Sports

The town that banned chocolate in quest for a minor league hockey title

The town that banned chocolate in quest for a minor league hockey title

Winning a hockey championship requires sacrifice from the players. But the Coachella Valley Firebirds are asking their fans for an unusual sacrifice of their own during the team’s push for the American Hockey League’s championship round:

Giving up all forms of chocolate as the Firebirds face the Hershey Bears for the Calder Cup.

Ahead of the Calder Cup Finals against the Hershey Bears, the Firebirds called for “a boycott and removal of all chocolate in the Coachella Valley, including chocolate bars, chocolate milk, chocolate ice cream, chocolate donuts, and chocolate chip cookies.”

The Thousand Palms, California-based minor league affiliate of the Seattle Kraken, the Firebirds suggested that “fans craving chocolate should hold off until the end of the Calder Cup Finals.”

But why?

The Bears, which have been playing in the AHL since 1938 and are an affiliate of the Washington Capitals, are based in Hershey, Pennsylvania, the home of the Hershey candy company.

Evan Pivnick, the Firebirds’ director of broadcast and communications, said the campaign was born out of their fans’ enthusiasm for the newest AHL franchise all season.

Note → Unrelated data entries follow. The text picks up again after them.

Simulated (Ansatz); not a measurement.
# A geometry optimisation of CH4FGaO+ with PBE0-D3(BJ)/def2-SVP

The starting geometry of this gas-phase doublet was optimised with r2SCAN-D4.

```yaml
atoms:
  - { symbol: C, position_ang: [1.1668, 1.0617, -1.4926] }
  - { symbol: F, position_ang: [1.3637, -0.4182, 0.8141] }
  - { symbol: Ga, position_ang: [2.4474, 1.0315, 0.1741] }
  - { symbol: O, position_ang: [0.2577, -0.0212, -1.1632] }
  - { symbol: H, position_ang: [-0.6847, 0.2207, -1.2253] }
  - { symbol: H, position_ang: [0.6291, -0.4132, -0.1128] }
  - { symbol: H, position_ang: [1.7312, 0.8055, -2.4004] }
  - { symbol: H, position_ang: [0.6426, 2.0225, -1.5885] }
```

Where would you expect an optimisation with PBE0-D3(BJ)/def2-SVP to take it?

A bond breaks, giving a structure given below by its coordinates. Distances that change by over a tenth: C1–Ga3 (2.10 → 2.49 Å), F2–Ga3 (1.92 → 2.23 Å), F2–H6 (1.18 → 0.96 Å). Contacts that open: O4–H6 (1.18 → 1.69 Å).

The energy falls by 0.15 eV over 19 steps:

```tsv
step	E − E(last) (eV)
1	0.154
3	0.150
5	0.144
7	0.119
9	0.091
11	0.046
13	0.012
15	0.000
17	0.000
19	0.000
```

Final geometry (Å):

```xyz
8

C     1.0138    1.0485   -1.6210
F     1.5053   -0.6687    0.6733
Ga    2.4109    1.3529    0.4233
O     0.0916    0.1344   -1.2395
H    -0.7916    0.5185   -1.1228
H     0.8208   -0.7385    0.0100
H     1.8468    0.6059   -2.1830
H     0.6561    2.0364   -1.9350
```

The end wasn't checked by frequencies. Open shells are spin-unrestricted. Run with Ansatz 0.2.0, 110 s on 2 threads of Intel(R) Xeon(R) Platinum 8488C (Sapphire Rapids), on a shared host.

“Our fans have been fantastic all year in terms of buying in and kind of doing whatever we kind of ask of them. So we were thinking of something to get a little rivalry going with the Hershey Bears,” he said. “We knew there was going to be one on the ice. So we settled on a chocolate boycott in the Coachella Valley off the ice. Don’t buy any. Don’t eat any. Just one of those old school little [gimmicks] to keep it fun and light.”

It’s the kind of attention-seeking more one might expect from a team that debuted in the AHL this season matched up against the league’s oldest franchise.

“We’re just happy that our fans are responding to this,” Pivnick said. “We’re trying to make a little bit of history against a very historic team.”

As Pivnick mentioned, the chocolate “ban” isn’t exactly a draconian one. The confection is still available around the Coachella Valley. Chocolate is also still being sold inside the team’s arena at concession stands — although their mascot, Fuego, attempted to make a statement by destroying some inventory on social media:

(Fans in the comments were quick to note that these were not Hershey chocolates. The team doesn’t sell any at home games, which now seems fortuitous.)

Rather than prohibiting the sale of chocolate, the Firebirds have decided to be more proactive:

They’ve instituted a chocolate amnesty program.

“We’re asking fans to bring in chocolate to the arena. One of our sponsors, Brandini Toffee, will exchange it out for a bag of popcorn,” Pivnick said.

Here’s where things go from symbolic to substantial for Coachella Valley: The team’s goal is to collect 1,000 pounds of exchanged chocolate to donate to the local FIND Food Bank, an organization “dedicated to relieving hunger, the causes of hunger, and the problems associated with hunger through awareness, education, and mobilization of resources and community involvement.”

The team is currently doing “chocolate exchanges” at home games and is working on having them at the Firebirds’ viewing parties. Coachella Valley lost to Hershey in Game 3 on Tuesday. The Firebirds lead the series 2-1, with Game 4 on Thursday.

He said the team wasn’t worried that the Bears might ban one of the Coachella Valley’s leading food items.

“We weren’t really worried, because one thing that the Coachella Valley is known for is dates. It’s a big agriculture area, and dates are the big thing,” he said. “I think when you stack up dates versus chocolate, I think chocolate’s going to win. We weren’t really too concerned about that.”

Coachella Valley has outscored Hershey 13-4 through three games in the series.

Obviously powered by the chocolate ban, right?

“We’d like to think there’s some correlation to it,” Pivnick said. “I’m not sure if anything is too hand in hand. But what we’ll say that it is that the withdrawal of chocolate has made us hungry for the Calder Cup.”